All of lore.kernel.org
 help / color / mirror / Atom feed
* Guest reboot issues since QEMU 6.0 and Linux 5.11
@ 2022-07-21 12:49 Fabian Ebner
  2022-07-21 15:51 ` Maxim Levitsky
  2022-07-28 10:13 ` Yan Vugenfirer
  0 siblings, 2 replies; 5+ messages in thread
From: Fabian Ebner @ 2022-07-21 12:49 UTC (permalink / raw)
  To: kvm, qemu-devel; +Cc: Thomas Lamprecht, Mira Limbeck

Hi,
since about half a year ago, we're getting user reports about guest
reboot issues with KVM/QEMU[0].

The most common scenario is a Windows Server VM (2012R2/2016/2019,
UEFI/OVMF and SeaBIOS) getting stuck during the screen with the Windows
logo and the spinning circles after a reboot was triggered from within
the guest. Quitting the kvm process and booting with a fresh instance
works. The issue seems to become more likely, the longer the kvm
instance runs.

We did not get such reports while we were providing Linux 5.4 and QEMU
5.2.0, but we do with Linux 5.11/5.13/5.15 and QEMU 6.x.

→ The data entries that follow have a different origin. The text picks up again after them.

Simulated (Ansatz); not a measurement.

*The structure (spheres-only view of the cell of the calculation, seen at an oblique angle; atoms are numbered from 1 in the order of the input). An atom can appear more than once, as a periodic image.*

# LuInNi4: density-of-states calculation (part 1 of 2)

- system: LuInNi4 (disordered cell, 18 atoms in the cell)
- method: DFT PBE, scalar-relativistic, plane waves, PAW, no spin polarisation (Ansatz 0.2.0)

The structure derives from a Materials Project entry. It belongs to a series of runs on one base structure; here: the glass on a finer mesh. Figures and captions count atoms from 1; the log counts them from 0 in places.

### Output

I'm just wondering if anybody has seen this issue before or might have a
hunch what it's about? Any tips on what to look out for when debugging
are also greatly appreciated!

We do have debug access to a user's test VM and the VM state was saved
before a problematic reboot, but I can't modify the host system there.
AFAICT QEMU just executes guest code as usual, but I'm really not sure
what to look out for.

That VM has CPU type host, and a colleague did have a similar enough CPU
to load the VM state, but for him, the reboot went through normally. On
the user's system, it triggers consistently after loading the VM state
and rebooting.

So unfortunately, we didn't manage to reproduce the issue locally yet.
With two other images provided by users, we ran into a boot loop, where
QEMU resets the CPUs and does a few KVM_RUNs before the exit reason is
KVM_EXIT_SHUTDOWN (which to my understanding indicates a triple fault)
and then it repeats. It's not clear if the issues are related.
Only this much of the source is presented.